Hello, I have been revising my understanding of statistics specifically bivariate data and the AQA A Level Mathematics Large Data Set. I have found the question below which I am hopelessly struggling with.
I have attached a copy of the data set here.
Using the data for the purchased quantities of food in the East Midlands from the LDS, plot a scatter diagram to investigate any correlation between purchased quantities of butter and margarine using data from 2006-2014.
Plot butter on the x-axis. Give your conclusions, including comments on the suitability of data.
So I have attempted to plot the scatter diagram. My first query is does the question intend for you to include both subsets of data on one axis, (which I have plotted on the x-axis) or rather does it demand two separate diagrams to investigate if there is any correlation, or a single diagram? I understand that in a scatter diagram the independent variable is plotted on the x-axis and the dependent variable on the y-axis. Since I did not think that either purchased quantities of butter nor margarine are dependent on each other I took them both to be independent variables and plot them on the x-axis.
Moreover, I have attempted to draw regression lines for each data set (lines of best fit) to better evaluate the distribution of the data, but do not think that I have done so accurately enough.
In the first diagram I have attached I believe that of the purchased quantities of butter the variables increase together thereby exhibiting a positive correlation, and presumably the correlation coefficient r has a positive value where r >0.
Similarly, of the purchased quantities of margarine the variables predominantly increase together and exhibit a positive correlation, however, this correlation is not as strong as for margarine and does include more outlying data points.
Moreover, the purchased quantities of butter continue to exceed that of margarine between 2006-2014 although there is a notable decline in the purchase of butter in 2009.
In terms of the suitability of the data, I believe that it is an extensive sample as it is divided among the regions of the UK and further collected to calculate an average for the purchased quantities per week, which is a very regular basis as opposed to say a month or year. The data extends from 2006-2014 which is a moderate time period to evaluate any changes in trend, although this could be extended from an earlier date to evaluate previous purchased quantities to broaden the data set and search for any further outliers. In this sense, the data is limited as it only concerns purchased quantities from 2006-2014 and excludes any previous or contemporary data.
However, would I instead plot the purchased quantities of margarine on the x-axis and thus the remaining variable, the purchased quantities of butter on the y-axis since a scatter diagram intends to show each pair of data values as a single point on the graph and to exhibit the type and strength of relationship between the two variables.

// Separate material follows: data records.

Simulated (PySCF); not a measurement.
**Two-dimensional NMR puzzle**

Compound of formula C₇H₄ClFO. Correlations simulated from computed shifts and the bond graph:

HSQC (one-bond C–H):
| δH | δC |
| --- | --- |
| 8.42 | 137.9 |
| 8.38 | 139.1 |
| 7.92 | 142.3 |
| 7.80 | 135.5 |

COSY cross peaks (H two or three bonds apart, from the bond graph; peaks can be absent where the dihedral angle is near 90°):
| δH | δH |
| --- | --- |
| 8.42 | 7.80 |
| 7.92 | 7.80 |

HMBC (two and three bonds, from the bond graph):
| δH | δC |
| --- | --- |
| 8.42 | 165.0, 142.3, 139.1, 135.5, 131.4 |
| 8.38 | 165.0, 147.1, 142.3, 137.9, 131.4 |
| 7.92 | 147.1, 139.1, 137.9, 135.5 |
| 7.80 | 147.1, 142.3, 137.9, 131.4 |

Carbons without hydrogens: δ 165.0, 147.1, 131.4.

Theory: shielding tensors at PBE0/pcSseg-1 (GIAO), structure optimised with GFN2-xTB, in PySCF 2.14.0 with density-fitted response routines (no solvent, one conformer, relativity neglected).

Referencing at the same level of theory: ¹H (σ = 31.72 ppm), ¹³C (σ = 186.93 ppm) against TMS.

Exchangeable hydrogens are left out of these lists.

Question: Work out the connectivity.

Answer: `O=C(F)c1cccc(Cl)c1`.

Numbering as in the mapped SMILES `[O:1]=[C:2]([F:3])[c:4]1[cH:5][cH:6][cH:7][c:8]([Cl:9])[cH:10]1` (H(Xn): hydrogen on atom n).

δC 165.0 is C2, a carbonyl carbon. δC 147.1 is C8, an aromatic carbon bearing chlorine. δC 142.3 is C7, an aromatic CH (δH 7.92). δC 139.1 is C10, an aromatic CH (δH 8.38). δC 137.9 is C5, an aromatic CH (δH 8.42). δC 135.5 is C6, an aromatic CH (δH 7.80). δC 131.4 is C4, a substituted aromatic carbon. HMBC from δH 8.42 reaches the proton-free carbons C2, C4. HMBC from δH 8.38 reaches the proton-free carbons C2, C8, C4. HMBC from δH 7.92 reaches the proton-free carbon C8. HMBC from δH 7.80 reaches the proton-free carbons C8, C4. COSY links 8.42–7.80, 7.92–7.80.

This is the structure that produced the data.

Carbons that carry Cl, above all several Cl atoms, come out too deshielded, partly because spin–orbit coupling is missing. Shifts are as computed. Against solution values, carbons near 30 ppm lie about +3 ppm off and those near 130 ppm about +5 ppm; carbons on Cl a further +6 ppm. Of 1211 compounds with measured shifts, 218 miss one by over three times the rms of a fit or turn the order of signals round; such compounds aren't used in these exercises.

I have also done so and attached the graph here. In which case, I believe that the two variables are shown to be exhibit moderate positive correlation, especially discernible for the latter three points on the diagram. However, would it be more suitable to state that as a whole the bivariate data is uncorrelated and has zero correlation, i.e. a value of 0 for the correlation coefficient r=0?
I really want to improve upon my plotting of scatter diagrams and interpretation of data. How could I correct or improve upon my answer here, clearly I am rather confused but I am trying to comprehensively evaluate the information given. I would be very grateful of any response.